"You know what it's like when you burn your hand, taking a cake out of the oven, or lighting one of them godless cigarettes? And it stings with a fearful pain, aye? And you run to clap a bit of butter on it to take the pain away, aye? Well, I'll tell ye, there'll be no butter in hell," warns Amos Starkadder (Sir Ian McKellan) in Cold Comfort Farm (1995). Actually that's the end of a long and hilarious tirade about the evils of the world leading to damnation. How can that possibly be funny? Because by the time you reach the tirade you are so immersed in the over the top satire it is icing on the cake. Cold Comfort Farm is our movie of the week.

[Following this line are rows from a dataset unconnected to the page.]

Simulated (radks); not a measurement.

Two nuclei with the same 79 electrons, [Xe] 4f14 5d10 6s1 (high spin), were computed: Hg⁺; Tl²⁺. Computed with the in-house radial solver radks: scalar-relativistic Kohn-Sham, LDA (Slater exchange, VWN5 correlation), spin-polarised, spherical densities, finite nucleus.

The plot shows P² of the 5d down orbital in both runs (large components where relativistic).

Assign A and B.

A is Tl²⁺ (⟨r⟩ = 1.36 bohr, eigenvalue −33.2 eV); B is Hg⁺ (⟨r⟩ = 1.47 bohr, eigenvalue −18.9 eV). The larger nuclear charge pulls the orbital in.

Kate Beckinsale stars as Flora Poste (Robert Poste's child as she is alternately addressed) an orphan from London who is left with an income of 100 pounds a year. Necessity drives Flora to live with distant relatives a la Dickens and Oh! what a morbid Dickensian house she falls into. From preacher Amos to demanding recluse (an family matriarch) Ada Doom to dimwitted eye-candy Seth (Rufus Sewell) Flora plows headlong into cliche. Flora is far from the wilting, accepting heroine that is so particularly irksome from the Brontes. Instead, Flora is the embodiment of Austen's practicality meeting PG Wodehouse's comic eccentrics.
Flora is very aware of her Austen like leanings and the Dickensian surroundings. She points at it all the while and is in fact an aspiring writer. Her horrible descriptions (it was winter. The grimmest hour of the darkest day of the year. The Golden Orb had almost disappeared behind the interlacing fingers of the hawthorn.), a intentionally provacative of the worst Victorian lingual excesses. She is a charming snob who is invariably correct, in the end Flora is triumphant.